By Janika ter Ellen
The Mars rover Curiosity has successfully landed on the red planet.
It's the biggest, most advanced and expensive robot ever sent to Mars and its successful touch down means we're a step closer to answering that age old question - are we alone in the universe?
It was a moment of elation when NASA realised their 2.5 billion pride and joy was safe and sound on Mars.
Curiosity can now begin its mission to search for the chemical building blocks of life.
“The most sophisticated rover ever built is now on the surface of the Red Planet where it will seek to answer age-old questions about whether life ever existed there on Mars, or if the planet can sustain life,” NASA says.

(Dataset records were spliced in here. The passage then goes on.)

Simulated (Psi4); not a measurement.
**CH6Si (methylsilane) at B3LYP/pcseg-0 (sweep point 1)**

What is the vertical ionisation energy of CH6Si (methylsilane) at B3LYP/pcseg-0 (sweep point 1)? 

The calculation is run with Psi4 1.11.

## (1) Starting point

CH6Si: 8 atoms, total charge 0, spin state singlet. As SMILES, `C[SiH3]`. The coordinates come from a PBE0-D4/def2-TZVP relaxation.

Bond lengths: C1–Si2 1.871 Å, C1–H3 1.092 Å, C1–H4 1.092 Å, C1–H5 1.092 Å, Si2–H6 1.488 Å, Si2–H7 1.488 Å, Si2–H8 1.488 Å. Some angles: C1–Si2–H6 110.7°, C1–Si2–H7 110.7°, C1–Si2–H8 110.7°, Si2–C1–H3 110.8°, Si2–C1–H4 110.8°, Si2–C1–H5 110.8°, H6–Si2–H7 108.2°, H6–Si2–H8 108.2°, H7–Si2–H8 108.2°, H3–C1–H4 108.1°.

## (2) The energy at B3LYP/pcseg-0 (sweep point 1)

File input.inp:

The emotion wasn't lost on a crowd of space enthusiasts watching a live feed of the unfolding action at Wellington's Carter Observatory.
“I was very tense and I was quite amazed to see nothing went wrong,” spectator Ilena Shadbolt says.
Others were already thinking ahead to the practical implications of the landing.
“In the future we might be able to discover life or go and live on Mars when all our resources burn out,” says student Alex Murray.
And he's not far wrong.
Recent missions to Mars were about whether water once existed there. Scientists concluded it did.
Now Curiosity is on the search for life, says Carter Observatory astrophysicist Clare Bretherton.
“The aim of this mission is to go that one step further and to look for some of the building blocks, hydrocarbons, the things you and I are made up of, and the conditions we think would be necessary to exist on Mars.”
The rover is designed to do the work of a geologist, extracting rocks and analysing them in an on-board lab.
If the results are good, the US plans to send humans to Mars by the 2030s.